In these days following Michaelmas, we continue to consider the first of Bishop Bull's sermons on the angels, entitled 'The Existence of Angels', on the text Hebrews 1.14. In this extract, Bull evokes the description gives of the Sadducees in the Acts of the Apostles, "For the Sadducees say that there is no resurrection, neither angel, nor spirit". There is also something of an echo of Christ's condemnation of the Sadducees in Matthew 22, "Ye do err, not knowing the scriptures". As Bull demonstrates, the existence and ministry of the angels is not dependent on the speculations and theories of the Schoolmen, but on the holy Scriptures, which establish what "is sufficient [cf. Article 6] for us to know and believe":

And so much of the real existence of angels, proved by the authority of the divinely-inspired writers, by the consent of heathen philosophers, and by very powerful reasons; which I thought fit to premise, lest there should happen to be any Sadducee in this congregation, lurking under the Christian. name and profession, (as it is certain too, too many such there are in the Christian world, and even in this our nation,) who might deride our intended discourse of angels, as spent upon a mere fiction, or creature of fancy, no where existing in the nature of things ... 

Now what do other Scriptures teach us to understand by "all the host of heaven?" The whole host of heaven consists of two parts, "the visible," and " the intelligible host of heaven." The "visible host of heaven" are the "sun, moon," and "stars," those glorious lights of heaven which we behold with our eyes; for so they are called Deut. xvii.3, and in divers other places. The "intelligible host of heaven" are the "angels," who are therefore frequently denoted by that appellation in the Holy Scriptures. So 1 Kings xxii.19, "I saw the Lord sitting on His throne, and all the host of heaven standing by Him, on His right hand, and on His left." So Psalm ciii.20, 21, "Bless the Lord, ye His angels, that excel in strength, that do His commandments, hearkening unto the voice of His word. Bless the Lord, all His hosts, ye ministers of His that do His pleasure." So Luke ii. 13, " And suddenly there was with the angel a multitude of the heavenly host, praising God," &c...

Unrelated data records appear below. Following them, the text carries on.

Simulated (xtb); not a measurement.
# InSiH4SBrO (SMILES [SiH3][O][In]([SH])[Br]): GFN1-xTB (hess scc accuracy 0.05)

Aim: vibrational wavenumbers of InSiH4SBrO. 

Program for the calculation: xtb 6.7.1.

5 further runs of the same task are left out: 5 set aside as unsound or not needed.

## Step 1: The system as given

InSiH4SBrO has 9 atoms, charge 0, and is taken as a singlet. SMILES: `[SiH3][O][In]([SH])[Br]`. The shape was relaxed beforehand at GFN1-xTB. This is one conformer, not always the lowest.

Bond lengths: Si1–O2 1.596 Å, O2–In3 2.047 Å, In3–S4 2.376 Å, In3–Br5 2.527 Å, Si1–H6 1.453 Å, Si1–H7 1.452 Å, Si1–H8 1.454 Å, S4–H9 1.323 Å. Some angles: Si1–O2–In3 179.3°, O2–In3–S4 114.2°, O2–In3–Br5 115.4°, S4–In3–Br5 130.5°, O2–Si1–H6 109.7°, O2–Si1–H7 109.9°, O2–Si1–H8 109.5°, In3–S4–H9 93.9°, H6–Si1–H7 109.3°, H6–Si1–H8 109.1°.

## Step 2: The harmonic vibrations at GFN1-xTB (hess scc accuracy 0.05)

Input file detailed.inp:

It is sufficient for us to know and believe, (and so much we must believe,) that the angels are creatures of God, made by the "Eternal Word, or Son of God," and receiving from Him a beginning of being, before which they were not. This doctrine is most evidently delivered in the Scriptures of the Old and New Testament. In the 148th Psalm, after the Psalmist had invited all the things above, and among them the angels, to celebrate the divine praises, he presently adds concerning all of them alike, "Let them praise the Name of the Lord, for He commanded and they were created." But most full is the text out of the New Testament; "For by Him" (i.e. the Son of God) "were all things created, that are in heaven, and that are in earth, visible and invisible, whether they be thrones, or dominions, or principalities, or powers : all things were created by Him, and for Him: and He is before all things, and by Him all things consist." And concerning this, there hath been always a perfect agreement in the Churches of Christ.